When your team is a double-digit underdog, allowing Saint Joseph's to shoot 63 percent from the field and letting Pat Calathes and Darrin Govens drop 26 apiece isn't exactly a winning prescription.
But then again, La Salle coach John Giannini is the one with a Ph.D.
In what the Explorers' coach called perhaps his biggest win in four years with the program, his team used 16 threes to stay with the Big 5 leaders. A few clutch plays sealed a thrilling 90-89 win.
With the Hawks (16-8, 2-1 Big 5) maintaining a lead for most of the first half, the Explorers (11-13, 2-1) took a 59-57 advantage on an 8-0 run early in the second. The game was neck-and-neck the rest of the way.
As the Hawks clung to a small lead with under five minutes to go, La Salle guard Rodney Green hit just his second field goal of the night on a tough layup to tie it at 81.
Then, after an Ahmad Nivins and-1 tied it up with 1:22 to go, Green threw down a thunderous put-back dunk on the next possession to take an 88-86 advantage.

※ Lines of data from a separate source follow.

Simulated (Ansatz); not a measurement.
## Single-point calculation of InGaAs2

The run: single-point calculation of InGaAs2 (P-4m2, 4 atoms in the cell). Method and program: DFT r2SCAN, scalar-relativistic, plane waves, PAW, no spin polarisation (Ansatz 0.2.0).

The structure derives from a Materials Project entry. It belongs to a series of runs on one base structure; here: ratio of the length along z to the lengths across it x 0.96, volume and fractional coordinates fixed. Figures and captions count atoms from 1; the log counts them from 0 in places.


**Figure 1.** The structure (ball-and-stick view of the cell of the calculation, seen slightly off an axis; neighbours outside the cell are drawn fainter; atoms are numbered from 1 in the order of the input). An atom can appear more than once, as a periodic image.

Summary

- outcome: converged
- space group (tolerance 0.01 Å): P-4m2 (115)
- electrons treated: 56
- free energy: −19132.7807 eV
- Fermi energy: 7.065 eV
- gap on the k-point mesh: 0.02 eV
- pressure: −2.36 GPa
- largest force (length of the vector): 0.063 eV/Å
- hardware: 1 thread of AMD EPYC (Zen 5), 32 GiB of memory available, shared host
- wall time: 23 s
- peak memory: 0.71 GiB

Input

Down by three, the Hawks had one last chance to tie in the final seconds, but point guard Tasheed Carr - who had only one turnover and seven assists in 30 minutes prior - lost control of the ball and the Explorers held on.
"Maybe the biggest thing that made me want to be the coach at La Salle was these kind of games," Giannini said.
The Hawks were left wondering what happened.
"We weren't sharp in our execution at the very end - we had two of our seven turnovers in that last minute," St. Joe's coach Phil Martelli said.
Even the Explorers still aren't sure how they did it.
"I was just . thinking, 'how did we give up 63 percent from the field and still win?'" Giannini said. "[Still,] nothing worth achieving is ever easy, and we worked our tails off for those 40 minutes out there."
Not a single second in last night's game was dull, and the final one may have been the most bizarre.
With Green at the free-throw line, up by one with one second to go, he missed the first attempt. Only needing to intentionally miss and make the Hawks chase a rebound, Green stopped mid-shot when he thought he heard whistle, causing a violation and turning it over.
The long inbounds pass was knocked away from Calathes, and Carr couldn't scoop it up and hit the short jumper in time.
"When I saw the ball [finally] hit the ground, I was pretty happy," Giannini said.
Martelli's team was in second place and within striking distance of Atlantic-10 leader Xavier, but this loss was a major setback - especially for a team fighting for an NCAA Tournament bid.
"We had talked about wanting to win the regular season, and that's probably gone now," Martelli said. "But we certainly want a bye [in the A-10 Tournament], we certainly want a piece of the Big 5, and we want to play in the postseason."
La Salle, on the other hand, jumps to eighth place out of the 14-team A-10 at 5-5. It will likely return to the conference tournament after being one of the two teams to not make it last season.
Right now, the Explorers are only thinking about the big upset they just pulled.
"To start to win is just a wonderful feeling," Giannini said. "It's a win that our kids earned - they earned it in the offseason, they earned it fighting through a lot of rough times, they earned it through fighting a lot of negativity and they earned it through continuing to believe in themselves."